Unmappable characters

asitagrawal · Post by **asitagrawal** » Tue Apr 17, 2007 3:05 pm

Hi,

I am having some isue with character translations.

The job under test is being run on exactly the same
database and input job params, except, the Operating System of the Ascential Server.

In case #1, the job is run on Windows 2000 Pro edition server,
and in case #2, I have Windows Server 2003 Enterprise Edition.

I am getting Unmappable characters Warning in the Case #2 and
not in Case #1. U may refer to the log file. ( see the URLs below ).

Can anyone throw some light on this situation ?
Case#1 Log File http://asit.agrawal.googlepages.com/Local.txt
Case#2 Log File http://asit.agrawal.googlepages.com/Production.txt

Warm Regards,
Asit

asitagrawal · Post by **asitagrawal** » Tue Apr 17, 2007 3:25 pm

On the DB2 stage and I have NLS set as Project default (MS1252)

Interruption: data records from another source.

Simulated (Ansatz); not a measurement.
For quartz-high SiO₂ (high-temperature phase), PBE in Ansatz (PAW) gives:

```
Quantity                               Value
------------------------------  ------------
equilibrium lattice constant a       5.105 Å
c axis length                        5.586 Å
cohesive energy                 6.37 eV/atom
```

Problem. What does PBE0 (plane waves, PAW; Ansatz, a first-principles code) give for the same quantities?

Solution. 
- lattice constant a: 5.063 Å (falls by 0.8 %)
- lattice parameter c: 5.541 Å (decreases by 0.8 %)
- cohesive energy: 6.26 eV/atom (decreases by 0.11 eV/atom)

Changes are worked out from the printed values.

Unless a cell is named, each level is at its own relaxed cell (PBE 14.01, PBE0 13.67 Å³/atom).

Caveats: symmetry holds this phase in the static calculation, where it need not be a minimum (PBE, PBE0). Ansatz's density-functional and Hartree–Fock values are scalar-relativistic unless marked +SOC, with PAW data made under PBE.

while writing into Flat File I have UNICODE.

Also, note that the same job, with same setting are giving different logs
when run on different OS Server !!

asitagrawal · Post by **asitagrawal** » Tue Apr 17, 2007 3:27 pm

I tried UTF8 for the DB2 stage, but no luck..

How did u resolve? Did u start getting correct characters in the file ??

ray.wurlod · Post by **ray.wurlod** » Tue Apr 17, 2007 3:36 pm

DataStage is not a translation tool. Use a consistent mapping throughout. The other important aspect is that you use the correct map. Lacking other information, this choice is likely to be an educated guess. Think about ISO 8859-1 as a possibility.

rafik2k · Post by **rafik2k** » Tue Apr 17, 2007 3:48 pm

asitagrawal wrote:I tried UTF8 for the DB2 stage, but no luck..

How did u resolve? Did u start getting correct characters in the file ??

In my case I used UTF8 for entire job.
try changing some other map.
Those invalid unhandled character was trunacted some other character.

asitagrawal · Post by **asitagrawal** » Wed Apr 18, 2007 5:55 am

Now, I was doing a test for the correct nls map for my case.

I am reading from DataBase and writing it to a Sequential File ( Seq #1 ).

In the next job, I am reading from Seq #1 and writing its data to a new Sequential file ( Seq #2 ).

The NLS settings for the Sequential File stages is UNICODE, with Byte-swapped and byte-order mark options selected.

Now, when the Seq #1 contains any data, then both the jobs run ok.. i.e Finish (Ok).

But, the problem is , if the Seq #1 does not contain any data, i.e a Seq #1 is blank, then the first job, ( one which is creating Seq #1 ) runs ok, but the second job , which is reading from Seq #1 and writing to Seq #2, Aborts.
The error message in the Director is ds_seqgetnext: Unable to read byte order mark - The operation completed successfully.

ray.wurlod · Post by **ray.wurlod** » Wed Apr 18, 2007 3:09 pm

DataStage NLS replies upon a byte order mark being present in the file header. This tells DataStage whether the byte order of the machine is big-endian or little-endian. Byte order is critically important when there can be more than one byte per character.

For example, in a hashed file the first two bytes are 0xacef or 0xefac depending on the byte-order of the machine.

Clearly a totally empty file can not have a byte order mark.

Your solution will involve pre-checking for the file's size and only executing where this is greater than or equal to 2 bytes.

ray.wurlod · Post by **ray.wurlod** » Mon Apr 23, 2007 4:42 pm

"UTF8" is like "UNIX" - every vendor has their own idea about what it should be. There are many eight-bit encodings of Unicode, all of which are entitled to call themselves "UTF8". There is no single UTF8.